BASED ON: Father Vince Looks at the Best of the Rest at the Oscars, From ‘Free Solo’ to ‘Mary Poppins Returns’

Mary Poppins Returns/Walt Disney Pictures

Our producer-at-large Father Vince Kuna, C.S.C., a USC film-school grad, does a regular feature here called BASED ON, looking at literary works adapted into TV or movies.

As Academy Awards night (February 24) approaches, here’s the skinny on the Oscar-nominated sequels of original movies or films based on the denoted source material. See previous posts for more detailed essays on the five films nominated for Best Adapted Screenplay.

Incredibles 2

As much as I loved the first Incredibles movie, you’d think that after a decade plus interlude, the filmmakers would have come up with a more original plotline than the government suppression of vigilante justice that seems to drive most superhero franchises. Nevertheless, the movie redeems itself at film’s end by suggesting the foolhardy nature of a mother fighting villains by herself, as she eventually learns it takes a family of superheroes (baby Jack Jack included) to save the day.

Ralph Breaks the Internet

Like the subject (video games) of its first movie, the Disney filmmakers consider the Internet to be a neutral entity in this sequel. As the second movie’s title suggests, it’s the use or misuse of the information superhighway where morality comes into play. I found myself at times disagreeing with what they found objectionable: i.e. Trolls. I think a few mischievous, inconvenient truth-tellers should roam the digital world, speech police be damned.

Avengers: Infinity War (based on the Marvel Comic book series)

I’m reserving judgment until the release of Avengers: End Game is released. To its credit, this truly felt like an intermediate chapter of a quartet, where nothing truly resolves. With so many characters hanging in the balance, the filmmakers did not even attempt an internal desire through line, the only focus is on an external want: defeating Thanos.

Christopher Robin

The title character growing up and re-visiting the stuffed animals come to life of his youth forms an intriguing premise even if the execution is sometimes stilted. Winnie the Pooh and friends offer wisdom that Christopher continues to draw from, but the childish playing with the stuffed animals is passed along to Christopher’s daughter, Madeline.

Ready Player One (based on the Ernest Cline novel)

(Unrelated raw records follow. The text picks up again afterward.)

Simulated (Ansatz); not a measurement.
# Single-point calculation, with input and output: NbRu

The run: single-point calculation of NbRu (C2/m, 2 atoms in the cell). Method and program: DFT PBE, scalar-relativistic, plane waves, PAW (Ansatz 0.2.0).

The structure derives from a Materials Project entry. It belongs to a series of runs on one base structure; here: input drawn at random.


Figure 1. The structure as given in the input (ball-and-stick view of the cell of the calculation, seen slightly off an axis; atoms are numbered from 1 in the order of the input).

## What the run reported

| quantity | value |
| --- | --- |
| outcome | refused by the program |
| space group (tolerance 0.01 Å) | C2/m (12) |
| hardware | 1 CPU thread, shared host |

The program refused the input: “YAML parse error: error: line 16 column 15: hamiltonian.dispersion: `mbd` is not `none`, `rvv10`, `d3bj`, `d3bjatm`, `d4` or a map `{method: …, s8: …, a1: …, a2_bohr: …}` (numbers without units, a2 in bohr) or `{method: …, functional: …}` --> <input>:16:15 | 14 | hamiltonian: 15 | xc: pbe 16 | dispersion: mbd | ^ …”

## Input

Steven Spielberg adapts some of the more mature elements in the novel to a wider PG-13 audience. What’s not sacrificed in the movie is the long, complex journey Wade/Parzival (Tye Sheridan) must undergo in finding an Easter Egg, actually a moral lesson, that our flesh and blood relationships, however messy, surpasses anything the virtual world could manufacture.

Solo: A Star Wars Story

Finally, a chapter in the Star Wars saga that breaks the mold of the three-pronged culminating battle scene. That is, a one-on-one lightsaber fight scene, a limited ground battle, and an all-encompassing space battle with compulsory death star or its rough equivalent blowing up. Critics were mixed and box office relatively low, but I believe this was a step forward in developing characters and texture, in the same vein the Young Indiana Jones Chronicles traded action for the cerebral.

Mary Poppins Returns

This rebooted musical works because there’s a believable impetus for the characters bursting spontaneously into song. I took each song as analogous to prayer. And there’s an arc to the songs/prayers throughout the movie: an adult character sings by themselves when they think no one nearby can hear them. The singing progresses to feeling comfortable singing with others (communal worship). Within those ensemble numbers, they begin singing in “tongues” (“Leery”)…until finally singing all together up in the sky at the final scene. Whether intended or not, Disney ends up making the year’s most Catholic-themed film, and I didn’t even mention a certain Mary who seems to keep reappearing.

Mary, Queen of Scots (based on the John Guy book)

The book tries to tell the English Reformation (or Revolution, depending on your ecclesiastical politics) through the Catholic point of view, via the eyes of Mary, Queen of Scots. It does so with measured success. Relying on the opinion of my favorite critics, the film fails for much the same reasons I didn’t care for The Favourite. They excised the intrigue of whether England would permit the practice Catholicism or place it under state control in the form of the Church of England. This question needled England from Elizabeth’s reign until just before Anne assumed the throne, but neither film really takes it up with any seriousness, making a choice instead to “sex-up” both movies. A shame seeing that the theme is timely: see the Vatican’s recent concession to China in the appointing of bishops.

Free Solo (runs concurrently to the two new chapters of Alex Honnold’s memoir, Alone on the Wall)

Honnold’s memoir makes the case that rock climbing without safety ropes and climbing partners is the modern-day blood sport. It’s hard to argue with him as viewing the documentary had my stomach turning and hoping that he safely summit the world’s most harrowing climb, El Capitan in Yosemite. The film version tells the story in visual terms, avoiding the technical jargon in the memoir.

Detainment (live-action short film based on police interrogations)

I don’t think the short film format was the best medium for the adaptation of Great Britain’s youngest ever convicted murderers. And it’s questionable whether the true crime story should have been adapted at all. A largely verbatim film condensed into thirty minutes only allows the film to explain the “how” of the murders. The little transcripts I’ve read elude more to the “why.” And filming without notifying the victim’s mother leads me to think the short was produced for shock value alone.

Image: Walt Disney Pictures

Click here to visit Father Vince Kuna’s IMDB page.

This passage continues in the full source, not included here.